“Girl,” by Jamaica Kincaid, is a single sentence story in the shape of a monologue. The speaker is a mother addressing a daughter of roughly adolescent age. The mother seems to be dealing out tough love to her daughter in a manner that seems quite condescending and even mean-spirited. My reaction to this story was to wonder: if “Girl was written about the relationship between a real mother and daughter, how would the daughter feel about her mother—that is was “Girl” a work of thanks, or indictment?
The language in this short story is obviously quite harsh, especially when directed at a young woman; however, I prefer to think that her mothers nagging is her way of passing her years of wisdom down to her daughter, whom she loves. Although there is an angry tone, the content of the rant seems to be information that is necessary to make the transition from adolescence to adulthood as a woman in this particular culture. I doubt that the mother’s rant would be well taken by the daughter at the time as it is rather insulting, though I do feel that the daughter would be grateful to have a mother who cared enough to provide worthwhile guidance in any form.
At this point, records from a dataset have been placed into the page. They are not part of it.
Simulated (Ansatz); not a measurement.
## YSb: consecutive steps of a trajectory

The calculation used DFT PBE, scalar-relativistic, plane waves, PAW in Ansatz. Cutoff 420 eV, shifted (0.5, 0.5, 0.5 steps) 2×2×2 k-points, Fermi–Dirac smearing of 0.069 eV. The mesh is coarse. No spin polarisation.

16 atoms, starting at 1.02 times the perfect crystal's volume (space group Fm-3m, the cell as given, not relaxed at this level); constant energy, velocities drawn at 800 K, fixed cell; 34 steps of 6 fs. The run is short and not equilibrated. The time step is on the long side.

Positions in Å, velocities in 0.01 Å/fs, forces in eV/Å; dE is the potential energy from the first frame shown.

In every healthy parent-child relationship, there are many life lessons passed from parent to child. The trick of “Girl” is that the monologue make the relationship seem unhealthy, even destructive, at first glance, but is actually evidence of a strong, albeit odd, relationship between mother and daughter. If the girl, at which the monologue was aimed, were ever to have a daughter, I am sure she would pass down the same lessons contained in this short story.